Open sourcing UgannA_SiyabasaV2

announcement

We’re Open-Sourcing UgannA Siyabasa V2 — Our Most Advanced Sinhala FastText Embedding Model

January 5, 2026

Today, we’re releasing UgannA Siyabasa V2, our most advanced FastText embedding model for the Sinhala language. This release marks an important step in our effort to strengthen open language infrastructure for low-resource languages and to make high-quality Sinhala NLP accessible to researchers, developers, and organizations worldwide.

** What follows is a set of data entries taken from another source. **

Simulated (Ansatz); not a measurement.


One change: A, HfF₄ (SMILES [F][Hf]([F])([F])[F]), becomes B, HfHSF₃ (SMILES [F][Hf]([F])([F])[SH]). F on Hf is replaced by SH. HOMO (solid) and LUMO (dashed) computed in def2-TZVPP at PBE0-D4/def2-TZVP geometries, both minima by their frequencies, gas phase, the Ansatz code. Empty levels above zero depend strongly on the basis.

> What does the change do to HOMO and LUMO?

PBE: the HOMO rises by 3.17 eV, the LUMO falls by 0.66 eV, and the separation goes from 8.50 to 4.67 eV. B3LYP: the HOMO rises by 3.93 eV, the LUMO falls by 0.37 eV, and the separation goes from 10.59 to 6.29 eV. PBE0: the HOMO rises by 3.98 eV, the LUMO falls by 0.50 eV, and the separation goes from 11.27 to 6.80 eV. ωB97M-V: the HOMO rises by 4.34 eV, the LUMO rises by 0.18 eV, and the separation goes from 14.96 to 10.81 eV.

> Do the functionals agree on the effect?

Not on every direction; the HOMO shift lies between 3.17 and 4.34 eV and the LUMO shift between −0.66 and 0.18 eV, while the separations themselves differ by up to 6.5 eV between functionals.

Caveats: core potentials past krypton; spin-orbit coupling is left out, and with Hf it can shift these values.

UgannA Siyabasa V2 was trained on a large, carefully processed Sinhala corpus and is designed for real-world natural language processing tasks, including semantic search, text similarity, clustering, and downstream machine learning applications. The model reflects our belief that language technology should be open, usable, and built with long-term ecosystems in mind.

About UgannA Siyabasa V2

UgannA Siyabasa V2 is a FastText-based word embedding model that produces 300-dimensional vector representations optimized for Sinhala. It offers improved vocabulary coverage, stronger semantic consistency, and efficient performance suitable for both offline and real-time use.

The model is now publicly available on Hugging Face: Get the model: https://huggingface.co/Remeinium/UgannA_SiyabasaV2

To make exploration easier, we’ve also released an interactive demo where users can test embeddings and similarity queries directly in the browser: Live test: https://huggingface.co/spaces/Remeinium/Embedding_Siyabasa

For developers building applications and services, the model can be accessed programmatically through our embedding API: Use via API: https://esdocs.ai.remeinium.com

Training Dataset

UgannA Siyabasa V2 was trained using the Clean Sinhala Text Corpus, a large-scale dataset curated and released by us to support Sinhala language research.

The dataset consists of approximately 17 GB of processed Sinhala text, compiled from diverse sources and refined through multiple preprocessing stages, including normalization, tokenization, deduplication, and noise removal. It is designed to balance scale with linguistic cleanliness, making it suitable for training embeddings and other foundational NLP components.

Dataset: https://huggingface.co/Remeinium/CleanSinhalaTextCorpus

Remeinium Open Model License

We’re releasing UgannA Siyabasa V2 under the Remeinium Open Model License (ROML), which permits both research and commercial use with attribution. This approach is intended to encourage broad adoption while preserving transparency around the model’s origin.

We see open models as shared infrastructure — tools that grow more valuable as more people build with them.

Looking Ahead

Sinhala remains a low-resource language in global AI systems, but it shouldn’t be low-ambition. By open-sourcing UgannA Siyabasa V2, we aim to support a growing ecosystem of tools, research, and applications that treat the language with the depth and seriousness it deserves.

This release is one step in a longer journey. We’ll continue improving language models, datasets, and APIs — and expanding toward broader multilingual and multimodal systems in the future.